After task force co-chairmen Maurice Boisvert and Robert Spellane explained incentives such as having the state itself make payments in lieu of taxes for social programs and the difficulty of finding common ground among the diverse interests in the mayor's task force, District 2 Councilor Philip P. Palmieri seemed less than impressed.
Saying that he believes it is necessary for the heads of social service agencies to change their attitudes, the councilor said, "I don't see much has changed."
He said he agrees with the agencies that the social services are of great benefit to the city. But he questioned why his council district
and District 4 have 80 percent of the social services in the city and why communities outside of Worcester, such as Paxton and Sutton have few or no social services. "I just ask that they help other communities," he said.
"As good as this report is, more needs to be done," Mr. Palmieri added.

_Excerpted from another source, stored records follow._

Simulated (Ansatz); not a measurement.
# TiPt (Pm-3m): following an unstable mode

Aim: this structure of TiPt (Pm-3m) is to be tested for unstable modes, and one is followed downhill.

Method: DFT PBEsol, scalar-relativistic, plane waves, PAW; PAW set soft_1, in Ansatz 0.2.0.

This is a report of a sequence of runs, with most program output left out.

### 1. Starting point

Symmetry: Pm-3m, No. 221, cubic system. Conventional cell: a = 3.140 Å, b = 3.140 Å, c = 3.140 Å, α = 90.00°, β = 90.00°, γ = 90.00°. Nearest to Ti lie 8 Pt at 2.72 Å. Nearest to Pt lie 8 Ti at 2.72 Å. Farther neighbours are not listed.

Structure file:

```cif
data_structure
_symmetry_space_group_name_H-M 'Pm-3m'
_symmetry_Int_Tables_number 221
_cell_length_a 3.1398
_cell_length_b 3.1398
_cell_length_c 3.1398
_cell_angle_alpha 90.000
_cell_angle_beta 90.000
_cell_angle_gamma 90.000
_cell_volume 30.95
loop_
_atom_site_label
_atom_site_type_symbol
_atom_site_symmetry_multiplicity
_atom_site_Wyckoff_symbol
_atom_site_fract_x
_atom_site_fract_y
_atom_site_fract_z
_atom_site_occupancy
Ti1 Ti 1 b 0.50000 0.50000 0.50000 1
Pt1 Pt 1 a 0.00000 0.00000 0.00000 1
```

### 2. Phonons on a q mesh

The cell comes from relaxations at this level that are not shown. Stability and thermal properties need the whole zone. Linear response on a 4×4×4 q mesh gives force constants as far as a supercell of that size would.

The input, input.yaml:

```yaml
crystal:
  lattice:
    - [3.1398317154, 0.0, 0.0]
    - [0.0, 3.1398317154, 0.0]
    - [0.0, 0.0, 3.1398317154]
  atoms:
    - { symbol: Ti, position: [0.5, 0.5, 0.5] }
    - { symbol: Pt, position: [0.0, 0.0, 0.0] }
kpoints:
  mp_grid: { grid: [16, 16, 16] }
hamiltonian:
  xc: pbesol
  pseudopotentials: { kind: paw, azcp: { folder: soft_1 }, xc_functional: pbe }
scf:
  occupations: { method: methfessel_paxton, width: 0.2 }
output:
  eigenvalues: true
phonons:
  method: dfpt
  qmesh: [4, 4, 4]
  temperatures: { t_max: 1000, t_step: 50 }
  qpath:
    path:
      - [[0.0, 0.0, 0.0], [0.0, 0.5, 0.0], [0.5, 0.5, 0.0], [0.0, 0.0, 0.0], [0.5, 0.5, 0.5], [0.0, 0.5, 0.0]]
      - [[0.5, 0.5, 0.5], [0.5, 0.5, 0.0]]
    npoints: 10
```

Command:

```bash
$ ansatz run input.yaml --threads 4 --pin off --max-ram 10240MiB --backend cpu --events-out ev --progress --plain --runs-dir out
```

But Jonathan Mannina, litigation director of the Legal Assistance Corporation of Central Massachusetts, said even the voluntary nature of the mayor's task force may go too far. He said advance notification of programs to neighbors and officials and mapping sites potentially runs afoul of the U.S. Fair Housing Act's prohibition on treating people with disabilities differently from those without disabilities.
Mr. Mannina, whose organization recently received a grant from the U.S. Department of Housing and Urban Development to enforce the fair housing act, said even voluntary guidelines can be seen as coercion because the city distributes community development block grants that some agencies depend on.